The S&P500 cash closed at 5187, having found supply kick-in at the 5200 level, with S&P500 futures reversing off 5226. Looking under the hood though and breadth was ok (65% of stocks closed higher) and we see signs of movement with materials finding better flow, and utilities also firing up, while tech and discretionary sectors – the star performers in the prior session - closed lower.
We’ve seen several individual pieces of news flow relating to companies like Walt Disney (weak subscriber growth), Apple (revealing a new AI-focused iPad), and Reddit (upgraded Q2 sales guidance to $240m-$255m), which have caused some pocked of volatility. We also saw headlines around ‘US to remove licenses for supply of chips to China’s Huawei’ which did no favours to Intel and Qualcomm, but shares were already finding sellers into the headlines, and this just kept the momentum skewed lower.
After being upbeat on names like Meta, Nvidia and Amazon in the prior session, the sellers have won out today - but little news the upside momentum never really got traction, which would then feed the options 0DTE market makers, who would hedge their exposures (by buying the stocks in question). The market will always go where it wants to go, but flow and sentiment are the prominent drivers on an intraday basis, and they were lacking today – tomorrow they could easily come back – price action will reveal all and it’s what we react to.
Calm conditions were seen again in the US bond market, where a 3yr Treasury auction went off to average demand, but with limited news (US consumer credit was weak at $6.27b), there was little to drive and the wash-up was yields modestly lower across the curve, and on any other day this could have been the reason many would give for why stocks should be higher and the USD lower.
On this point, the USD staged a rally from the open of US cash equity trade, with the DXY rallying from 105.05 into 105.45, driven in part by EURUSD falling from a session high of 1.0787 to 1.0748, and just below Monday's low. AUDUSD hit a low of 0.6587 post-RBA meeting before chopping in a range of 0.6624 to 0.6588. A number of AUD longs taking some of that positioning off the table after the RBA didn’t provide the explicit roadmap that takes us to hikes in August, and Aussie rates pricing now sees a more sanguine 1-in-5 chance of a hike in the August meeting. It feels right to have some degree of hiking expectations backed into the Aussie rates curve – Gov Bullock said they discussed hikes at this meeting - and this pricing will move dynamically to the upcoming Aussie data - Wage price index, employment data, and next month's CPI print will be looked at closely.

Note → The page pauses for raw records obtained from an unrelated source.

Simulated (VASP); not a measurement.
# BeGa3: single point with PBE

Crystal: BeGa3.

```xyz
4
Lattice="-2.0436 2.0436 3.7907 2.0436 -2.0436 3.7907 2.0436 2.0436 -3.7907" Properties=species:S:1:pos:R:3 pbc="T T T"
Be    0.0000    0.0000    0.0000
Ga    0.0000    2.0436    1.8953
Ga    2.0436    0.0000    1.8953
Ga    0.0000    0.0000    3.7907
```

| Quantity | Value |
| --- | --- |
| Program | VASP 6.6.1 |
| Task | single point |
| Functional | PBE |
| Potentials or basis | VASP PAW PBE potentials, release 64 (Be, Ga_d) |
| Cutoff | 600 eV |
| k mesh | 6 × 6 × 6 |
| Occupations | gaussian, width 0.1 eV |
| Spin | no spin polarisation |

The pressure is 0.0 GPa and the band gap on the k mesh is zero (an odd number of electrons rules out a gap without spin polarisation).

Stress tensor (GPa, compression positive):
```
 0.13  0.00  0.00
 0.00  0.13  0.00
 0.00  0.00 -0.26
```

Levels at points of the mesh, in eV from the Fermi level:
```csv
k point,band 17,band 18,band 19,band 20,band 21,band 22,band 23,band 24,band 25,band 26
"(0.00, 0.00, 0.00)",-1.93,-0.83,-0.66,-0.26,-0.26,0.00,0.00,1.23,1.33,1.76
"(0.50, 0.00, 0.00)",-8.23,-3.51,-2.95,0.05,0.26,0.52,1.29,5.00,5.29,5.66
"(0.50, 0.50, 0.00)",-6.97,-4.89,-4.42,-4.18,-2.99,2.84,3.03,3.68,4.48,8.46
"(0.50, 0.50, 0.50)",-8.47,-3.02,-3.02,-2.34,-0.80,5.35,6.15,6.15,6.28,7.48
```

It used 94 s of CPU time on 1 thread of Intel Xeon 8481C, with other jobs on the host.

Looking ahead today we get the Riksbank meeting, so SEK exposures will need to be managed. Economists see a slight skew in a 25bp cut, while SEK swaps price a higher probability of easing, so one could argue the bigger move in the SEK comes if the Riksbank leave rates on hold (than what we’d get if they do ease).
The BoE steps up tomorrow with traders still pricing the first cut in August. GBPUSD looks to trade heavy into the meeting, with EURGBP also pushing higher and eyes a break of 0.8600, with many positioning for dovish risks - the commentary aside, one minor development for GBP shorts would be if BoE member Ramsden joins Dhingra in calling for cuts, leaving the voting split at 7-2. The dynamics unfolding in UK services inflation does offer the bank some increased flexibility on policy relative to other central banks, such as the Fed and RBA.
A touch of red is seen in the commodity space, and with limited tier 1 news to drive we see copper, gold, and crude a touch lower on the day. A look at the intraday tape of gold, we see a range of 2329 to 2310 with a slight downwards bias - but a hard one for the day traders and the moves intraday lacked any real duration to allow short-term trader to hold positions.
Turning to the Asia open our opening calls are mixed, with the ASX200 opening 0.2% higher at 7808, so the bulls will naturally want to hold the big figure. The NKY225 looks to underperform with a flat open eyed in HK. The sector leads from the US may support the ASX200 given the weight towards materials names, but BHP looks set to open 0.4% higher, with CBA’s ADR +0.2%.